Head Movement is a fundamental method of defense in Boxing. And I believe that head movement is the first method of defense that all beginners in Boxing should learn.
The reason why I think all beginners in Boxing should start off with head movement is that it will allow them to feel successful and dynamic right away. And it’ll allow beginners to feel like their Boxing idols right away.
Plus it’s fun.
There’s many ways to move my head when someone’s trying to punch me in the face. There’s slipping, ducking, weaving and there’s the snapback.
All of these methods of moving my head have a specific purpose but there’s one method of head movement that all beginners in Boxing should start off with.
The Duck is when you drop your head straight down.
When you do the Duck, you’re using your legs and you’re bringing your right knee to the ground. Essentially, you’re doing a lunge as you’re hitting a Duck.
You should be able to do the Duck with a child on your shoulders. Meaning, you’re not bending from the hip and you’re not bringing your head forward.
When you’re Ducking, you’re just bringing your head straight down to ensure that your partner’s punch misses. Your partner’s punch should just float past the top of your head when you’re ducking it.
The main reason that you want to start off with the Duck as an absolute beginner in Boxing is that the Duck ensures that you’re in balance. When you’re slipping or weaving, there’ a tendency to whip your head too much from side to side; thus, creating a scenario where you might be off balance.
When you’re Boxing, you always want to stay in balance so that you can always be in position to punch. if you’re out of balance, there’s no way for you to throw punches with power and accuracy.

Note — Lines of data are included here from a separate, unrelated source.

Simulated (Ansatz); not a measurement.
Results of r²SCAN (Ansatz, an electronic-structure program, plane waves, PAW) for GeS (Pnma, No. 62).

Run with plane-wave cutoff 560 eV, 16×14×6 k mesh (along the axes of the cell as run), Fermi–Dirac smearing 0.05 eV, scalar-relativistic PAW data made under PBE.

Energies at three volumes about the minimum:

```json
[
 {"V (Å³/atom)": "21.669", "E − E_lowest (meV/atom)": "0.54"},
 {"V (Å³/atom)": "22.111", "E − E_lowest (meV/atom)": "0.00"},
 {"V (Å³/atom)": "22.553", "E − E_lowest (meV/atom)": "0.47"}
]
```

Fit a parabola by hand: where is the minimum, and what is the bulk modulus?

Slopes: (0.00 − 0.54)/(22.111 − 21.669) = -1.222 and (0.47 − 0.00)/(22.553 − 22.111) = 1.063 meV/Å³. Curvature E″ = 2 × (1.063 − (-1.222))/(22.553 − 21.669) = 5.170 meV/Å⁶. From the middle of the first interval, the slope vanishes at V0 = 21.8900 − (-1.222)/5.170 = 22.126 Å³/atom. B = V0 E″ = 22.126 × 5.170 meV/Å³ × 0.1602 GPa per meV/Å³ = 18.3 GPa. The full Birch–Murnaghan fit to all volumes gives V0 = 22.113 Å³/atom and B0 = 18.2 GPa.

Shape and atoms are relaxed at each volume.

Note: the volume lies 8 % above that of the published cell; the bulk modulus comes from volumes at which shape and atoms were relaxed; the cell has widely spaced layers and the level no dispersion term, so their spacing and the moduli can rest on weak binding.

Constantly being in position to throw punches with proper balance, form and accuracy is the primary principle behind Boxing.
It is critical that we’re always in balance when we’re Boxing.
Thus, the Duck should be the first form of head movement that you master so that your balance stays perfect. Once you’ve mastered the proper timing and positioning for the Duck; then, you can graduate to slipping and weaving.